Question

Standard entropy of ${{\text{X}}_{\text{2}}}$, ${{\text{Y}}_{\text{2}}}$ and ${\text{X}}{{\text{Y}}_{\text{3}}}$ are ${\text{60}}$, ${\text{40}}$ and $50{\text{ J }}{{\text{K}}^{ - 1}}{\text{ mo}}{{\text{l}}^{ - 1}}$ respectively. For the reaction, $\dfrac{1}{2}{{\text{X}}_2} + \dfrac{3}{2}{{\text{Y}}_2} \to {\text{X}}{{\text{Y}}_3}{\Delta {\text{H}}} = - 30{\text{ kJ}}$. To be at equilibrium the temperature will be:
A) $500{\text{ K}}$
B) $750{\text{ K}}$
C) $1000{\text{ K}}$
D) $1250{\text{ K}}$

Answer 1

The measure of randomness or disordered distribution is known as entropy. The randomness is always higher in a gaseous state. More the number of gaseous molecules higher is the entropy. To solve this we must know the expression that gives the relation between free energy, entropy and enthalpy.

Formula Used:
${{\Delta }}{{\text{S}}_{{\text{reaction}}}} = {{\Delta }}{{\text{S}}_{{\text{products}}}} - {{\Delta }}{{\text{S}}_{{\text{reactants}}}}$
${{\Delta G}} = {{\Delta H}} - {{T\Delta S}}$

Complete step by step answer:
We are given the reaction as follows:
$\dfrac{1}{2}{{\text{X}}_2} + \dfrac{3}{2}{{\text{Y}}_2} \to {\text{X}}{{\text{Y}}_3}$
We know that the measure of randomness or disordered distribution is known as entropy.
We will first calculate the change in entropy of the reaction using the equation as follows:
${{\Delta }}{{\text{S}}_{{\text{reaction}}}} = {{\Delta }}{{\text{S}}_{{\text{products}}}} - {{\Delta }}{{\text{S}}_{{\text{reactants}}}}$
Where, ${{\Delta }}{{\text{S}}_{{\text{reaction}}}}$ is the change in entropy of the reaction.
We are given that the standard entropies of ${{\text{X}}_{\text{2}}}$, ${{\text{Y}}_{\text{2}}}$ and ${\text{X}}{{\text{Y}}_{\text{3}}}$ are ${\text{60}}$, ${\text{40}}$ and $50{\text{ J }}{{\text{K}}^{ - 1}}{\text{ mo}}{{\text{l}}^{ - 1}}$ respectively. Thus,
${{\Delta }}{{\text{S}}_{{\text{reaction}}}} = {\text{50}} - \left( {\dfrac{3}{2} \times 40 + \dfrac{1}{2} \times 60} \right)$
${{\Delta }}{{\text{S}}_{{\text{reaction}}}} = - 40{\text{ J }}{{\text{K}}^{ - 1}}{\text{ mo}}{{\text{l}}^{ - 1}}$
Thus, the change in entropy of the reaction is $- 40{\text{ J }}{{\text{K}}^{ - 1}}{\text{ mo}}{{\text{l}}^{ - 1}}$.

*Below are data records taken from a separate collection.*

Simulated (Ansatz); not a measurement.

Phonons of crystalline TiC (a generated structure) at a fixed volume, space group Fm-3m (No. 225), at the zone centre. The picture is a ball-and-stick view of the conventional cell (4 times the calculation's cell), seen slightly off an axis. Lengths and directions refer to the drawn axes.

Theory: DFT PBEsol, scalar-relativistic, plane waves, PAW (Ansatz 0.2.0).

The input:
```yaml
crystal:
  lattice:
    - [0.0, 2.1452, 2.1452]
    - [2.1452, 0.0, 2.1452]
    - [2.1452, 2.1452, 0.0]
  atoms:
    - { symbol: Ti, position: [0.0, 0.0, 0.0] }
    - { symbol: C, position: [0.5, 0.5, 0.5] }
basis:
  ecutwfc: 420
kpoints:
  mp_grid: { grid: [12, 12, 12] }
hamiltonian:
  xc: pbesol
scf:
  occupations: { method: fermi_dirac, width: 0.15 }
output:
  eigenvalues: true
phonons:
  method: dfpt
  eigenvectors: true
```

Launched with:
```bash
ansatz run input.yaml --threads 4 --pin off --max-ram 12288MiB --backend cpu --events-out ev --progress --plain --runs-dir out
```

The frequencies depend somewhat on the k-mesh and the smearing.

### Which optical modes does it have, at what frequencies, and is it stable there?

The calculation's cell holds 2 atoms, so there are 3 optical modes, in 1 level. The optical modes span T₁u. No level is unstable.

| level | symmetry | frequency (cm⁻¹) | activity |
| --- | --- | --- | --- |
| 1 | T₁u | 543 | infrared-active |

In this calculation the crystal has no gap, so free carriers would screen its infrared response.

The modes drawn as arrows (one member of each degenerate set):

We know the expression that gives the relation between free energy, entropy and enthalpy is as follows:
${{\Delta G}} = {{\Delta H}} - {{T\Delta S}}$
Where, ${{\Delta G}}$ is the change in Gibbs free energy,
${{\Delta H}}$ is the change in enthalpy,
$T$ is the temperature,
${{\Delta S}}$ is the change in entropy.
At equilibrium, ${\Delta G} = 0$. Thus,
${{\Delta H}} = {{T\Delta S}}$
${\text{T}} = \dfrac{{{{\Delta H}}}}{{{{\Delta S}}}}$

We are given that for the reaction $\Delta {\text{H}} = - 30{\text{ kJ}} = - 30 \times {10^3}{\text{ J}}$ and the change in entropy of the reaction is $- 40{\text{ J }}{{\text{K}}^{ - 1}}{\text{ mo}}{{\text{l}}^{ - 1}}$. Thus,
${\text{T}} = \dfrac{{ - 30 \times {{10}^3}{\text{ J}}}}{{ - 40{\text{ J }}{{\text{K}}^{ - 1}}{\text{ mo}}{{\text{l}}^{ - 1}}}}$
${\text{T}} = 750{\text{ K}}$
Thus, for the reaction to be at equilibrium the temperature will be $750{\text{ K}}$.

Thus, the correct option is (B).

Note: For an endothermic process, the value of $\Delta H$ is positive. In an endothermic process, heat is absorbed and the system feels cold. A negative value of $\Delta H$ indicates that the reaction is an exothermic process. In an exothermic process, heat is released or given out. We are given that for the reaction $\Delta {\text{H}} = - 30{\text{ kJ}}$ and thus, the reaction is exothermic.